If you are a user of Google’s products, it is probably pretty likely that you use Google Chrome for your web browser. This robust browser experience is a joy to use that many a user swear by. Google stands behind Chrome so much that they have even gone so far as to create their own OS based off of Google Chrome’s architecture. That OS brought along the Chromebook and Chromebox, which are now helping Chrome OS give other long standing OS’s a run for their money. But one can not consider Google Chrome or Chrome OS without understanding the very underpinnings which make it work and function so well. You see, Google Chrome was designed to be a lightning-fast, reliable, customizable, and easy to use experience designed to make your online life easier. To give an example of one of those perks, Google Chrome can let you keep track of what webpages you view on your mobile phone via your Chrome browser on your desk to and vice-versa. That flexibility can be a godsend at times. Chrome OS was designed to be a lightweight OS built around the Chrome brower’s speed, versatility and top-grade security.

In order to be light weight, Chrome OS does something different than most OS’s one may be used to. It does all of its work via the cloud (aka internet). Everything from editing or creating documents, to managing your social life, to consuming any form of media as all done via the internet. Chrome OS and the Chrome browser attempt to make the experience more desktop-like by having developers submit web applications or web applications, or web apps, to their Chrome Web Store. Those web apps allow Chrome OS users to perform a lot of the functions, that their Windows-using counterparts perform via downloaded applications, entirely on the web. This keeps the system running fast and requires considerably less processing power in the long run.

Moving everything we do the cloud has been an interesting debate as of recent. Yet, that debate over doing things solely through the cloud versus having a PC that can do things from within downloaded programs has not stopped our friends at Google from innovating and pushing the envelope with Chrome OS and its web apps. One of the latest pieces of news coming from Google’s Chromium Blog on January 28th is that implementation and development is being done to allow Chrome Apps to be packaged up, submitted and usable as apps in the Google Play Store. Chrome Apps for Android is a great concept that will allow developers for Google Chrome browser to port their web apps over to the Android, but at what cost. Maybe I should explain what I mean by cost.

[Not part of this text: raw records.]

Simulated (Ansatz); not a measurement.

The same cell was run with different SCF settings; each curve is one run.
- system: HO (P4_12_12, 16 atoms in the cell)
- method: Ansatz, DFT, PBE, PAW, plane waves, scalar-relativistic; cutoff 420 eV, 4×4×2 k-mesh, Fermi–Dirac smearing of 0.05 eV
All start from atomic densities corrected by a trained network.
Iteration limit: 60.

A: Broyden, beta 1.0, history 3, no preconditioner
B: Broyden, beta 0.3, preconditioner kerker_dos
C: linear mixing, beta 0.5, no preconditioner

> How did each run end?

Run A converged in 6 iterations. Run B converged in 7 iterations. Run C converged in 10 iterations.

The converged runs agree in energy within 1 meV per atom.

One of the biggest possible problems with the idea of Chrome web apps being ported over is consistency from the web app version users experience via Google Chrome and the end user experience that would be felt on the Android side of things. Things have begun to look pretty good in the Google Play Store as apps that have been hastily thrown together and poorly made are on a downslide and beautifully functioning, visually appealing native applications are becoming the norm. What would happen if the implementation of this Chrome web apps on Android simply opened the door for shoddy, half-done apps to resurface within the Play Store. That most certainly wouldn’t be good or pleasant for the Android community at large. I mean, we just starting getting a handle on this poorly done app issue right? Right.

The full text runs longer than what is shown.